Most Realistic Recordings


I was recently listening to my daughter practice the piano and I was enjoying quite a full-body sonic experience. I later went to my system and picked out a few piano recordings that I suspected were recorded well, but as I listened, I just didn't have anything close to the same experience. The piano just didn't sound right, nor nearly as full as I had just experienced while listening to my daughter. I know what pianos sound and feel like. I grew up playing many different types and understand their differences. I've done some research on recording pianos and have learned they are particularly difficult to record well.

As I've delved deeper into this audio hobby/interest and acquired more respectable gear, the more general question that keeps coming to my mind is this: How did this music sound at the time it was recorded? (presuming it was a person playing an instrument, not something "mixed" or electronic). Meaning, if I had been in the room, would I have heard or felt the same? Or is there something about the recording setup/micing/mixing/etc. that has failed to capture the moment? Or has the audio engineer intentionally filtered some of that out?

Now, being an audiophile (i.e., a music lover) has many paths and many goals. For me, I love lots of different kinds of music and am not too caught up in the ever changing landscape of audio gear and the need to try something new. I hope to get to the point where a well-captured recording sounds realistic in my room on my system. I like full-spectrum sound (i.e., if the note/sound is in the track, I want to hear it). I know that accurate, realistic reproduction through any system is depends a great deal on the equipment and the room it's being played back in. I don't expect my system to give me that jaw-dropping "I'm there" experience (yet), but some day I hope to get there.

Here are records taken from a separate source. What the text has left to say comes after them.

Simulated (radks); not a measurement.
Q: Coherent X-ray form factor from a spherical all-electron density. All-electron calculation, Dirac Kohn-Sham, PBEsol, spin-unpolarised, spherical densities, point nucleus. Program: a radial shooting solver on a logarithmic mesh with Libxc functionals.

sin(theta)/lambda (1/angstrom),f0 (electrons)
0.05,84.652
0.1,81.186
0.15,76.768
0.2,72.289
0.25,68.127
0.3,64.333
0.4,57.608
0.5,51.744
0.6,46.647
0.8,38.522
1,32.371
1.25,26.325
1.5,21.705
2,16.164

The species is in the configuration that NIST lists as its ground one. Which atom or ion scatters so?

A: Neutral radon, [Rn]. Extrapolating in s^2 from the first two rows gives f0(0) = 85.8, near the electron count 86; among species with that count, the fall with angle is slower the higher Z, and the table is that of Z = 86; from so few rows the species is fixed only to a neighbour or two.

So, to my question above, I would very much love to hear if anyone feels they have heard an album, a track, a recording of some kind that could be used to test out the "realism" of one's system. What would you say is a recording that more accurately captured the sonic hologram of the moment it was performed. Any genre is ok. And if you think a particular studio/company does this well, I'd love to hear about it!

And, please, I don't want the conversation to about gear or room treatment. This is about the recording itself, the source material, and how accurately the entire moment is captured and preserved. I respect everyone's personal experiences with your system, whatever it's comprised of. So, please don't argue with each other about whether a recording didn't sound realistic to you when it sounded realistic to someone else. Let's be civil and kind, for how can you deny what someone else's ears have heard? Thank you! I'm excited to learn from you all!

tisimst

I don't know in what numbers Robert Fulton (speaker and amplifier designer of Fulton Musical Industries---FMI, as well as recording engineer) pressed his ARK label LP's, but they are very special. Minimalist mic'ed, recorded in local Minnesota churches, Fulton managed to capture the sound of pipe organs and choirs far, far better than have most big-label engineers.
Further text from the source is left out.